The Vienna-based trio - Aaron Maria Steiner (keys, sampling, lights), Michael Naphegyi (drums, toys, electronics), and Joachim Huber (bass, tiny machines) - crafts what they call "electrified jazz". But this moniker feels insufficient for the labyrinth of moods, genres, and futurescapes mapped across the album’s two halves. Imagine Sun Ra’s Arkestra docking with Kraftwerk in a biomechanical utopia where Philip K. Dick pens the liner notes.

The album’s first picture is a wistful celebration of a posthuman world, where humanity’s obsolescence hums with pastel nostalgia. Tracks like “A Monolith’s Dream” and “Skeleton Dance” blend retro sci-fi synths with lo-fi grooves, evoking the grainy charm of forgotten VHS tapes of tomorrow. There’s a sly kitschiness here, but it’s wielded with intention, as if the monolith has been watching too many Kubrick films and taken up DJing. The standout, “Earth Tape”, layers celestial arpeggios over languid rhythms, while “Dawn” closes the chapter in a luminous exhale, as if heralding a sunrise no human eyes will ever see.

But the dream turns nightmare in the album’s second half. “Mother Engine” and “Red Steam” dive into a dystopian soundscape of mechanical throbs and industrial despair, a claustrophobic meditation on humanity’s self-destructive inertia. The improvisational approach shines here, imbuing the album with an unpredictability that mirrors its thematic descent into chaos. By the time we reach the 16-second dirge of “Doom”, it’s not just the monolith dreaming - it’s humanity, startled awake, gasping in the wreckage.

Teleport Collective’s roots in Vienna’s underground are evident in their fearless experimentation. Known for their live alchemy of composition, improvisation, and raw sonic play, the trio distills these elements into a studio creation that feels alive, pulsing with urgency and mischief. It’s worth noting their former incarnation as Killah Tofu - a name that hints at their irreverent ethos, which persists even in the face of grand, speculative themes.

The production here is pristine yet textured, as though engineered to sound both archaic and futuristic. Steiner’s synth work alternates between luminous and menacing, Naphegyi’s drum machines glitch like a malfunctioning assembly line, and Huber’s bass burbles with the mechanical soul of forgotten engines.

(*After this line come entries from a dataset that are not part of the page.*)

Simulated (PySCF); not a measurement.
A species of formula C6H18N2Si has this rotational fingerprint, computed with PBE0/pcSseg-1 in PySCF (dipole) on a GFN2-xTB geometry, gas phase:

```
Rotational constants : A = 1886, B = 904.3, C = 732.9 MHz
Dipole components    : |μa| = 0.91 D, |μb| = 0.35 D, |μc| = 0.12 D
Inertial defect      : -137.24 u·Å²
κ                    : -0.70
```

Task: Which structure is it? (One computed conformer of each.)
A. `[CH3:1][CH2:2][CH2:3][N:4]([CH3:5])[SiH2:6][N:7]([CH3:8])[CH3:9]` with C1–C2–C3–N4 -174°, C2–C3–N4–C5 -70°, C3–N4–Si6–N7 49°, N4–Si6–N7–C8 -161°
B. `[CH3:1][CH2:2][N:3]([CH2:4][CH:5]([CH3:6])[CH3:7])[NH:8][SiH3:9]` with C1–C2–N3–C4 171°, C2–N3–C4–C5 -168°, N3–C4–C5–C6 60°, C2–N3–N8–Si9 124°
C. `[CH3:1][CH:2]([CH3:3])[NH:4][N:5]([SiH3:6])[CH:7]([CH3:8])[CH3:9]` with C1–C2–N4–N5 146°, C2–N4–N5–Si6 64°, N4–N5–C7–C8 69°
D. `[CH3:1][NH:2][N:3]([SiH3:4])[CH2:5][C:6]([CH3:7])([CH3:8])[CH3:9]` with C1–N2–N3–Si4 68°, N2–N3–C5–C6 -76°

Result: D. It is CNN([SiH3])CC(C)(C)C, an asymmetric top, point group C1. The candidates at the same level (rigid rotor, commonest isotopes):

Ironically, for a record about humanity’s vanishing relevance, "A Monolith’s Dream" pulsates with deeply human qualities: irony, nostalgia, wonder, and dread. It’s a warning, an elegy, and a celebration all at once - music that feels like peering into the rearview mirror of a spaceship as Earth fades into memory.

Essential for: fans of experimental jazz, retrofuturistic soundtracks, and anyone seeking the perfect soundtrack for dreaming of dystopias.